A cartoon that was free to watch on YouTube the whole time it aired just made more than $37 million in movie theaters. The studio behind it, around 100 people in Sydney, paid for the entire thing by selling plushies and T-shirts.
The Amazing Digital Circus ended this month after nine episodes and almost three years. No network paid for it, and no investor put in money. The studio, Glitch Productions, started in 2017 as two brothers animating in a family home in Sydney. Years earlier, one of them, Luke, had built a Super Mario fan channel called SMG4. It grew big enough to pay for the move into their own shows.
Each episode cost up to $300,000 to make. Most of that money came from selling merchandise, plus ad revenue and a few government arts grants. The shows stayed free. Anyone could watch the whole series on YouTube without paying.
Netflix started carrying the show in 2024, but the deal was unusual. New episodes still came out on YouTube first, for free, and Glitch kept full control of the story. Netflix could stream it but had no say in how it was made.

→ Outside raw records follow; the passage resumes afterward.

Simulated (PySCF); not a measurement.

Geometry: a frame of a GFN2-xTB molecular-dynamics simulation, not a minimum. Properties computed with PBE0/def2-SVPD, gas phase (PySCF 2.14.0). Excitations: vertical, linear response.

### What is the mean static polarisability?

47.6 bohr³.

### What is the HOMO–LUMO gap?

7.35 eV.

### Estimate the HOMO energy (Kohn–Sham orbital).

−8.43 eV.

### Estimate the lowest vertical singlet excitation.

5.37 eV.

By the end, the first episode alone had passed 440 million views, more people than live in the United States, and more than any other independent cartoon pilot on YouTube. The finale, called The Last Act, ran in cinemas first. It opened to $36.6 million worldwide and set new records for the company that put it in theaters, then went up free online two weeks later.
Most cartoons get paid for by a studio and hidden behind a paywall, and the audience only shows up at the end. Glitch did it the other way around. The fans came first, the show stayed free, and the merchandise paid for everything else, including a finale that packed theaters around the world.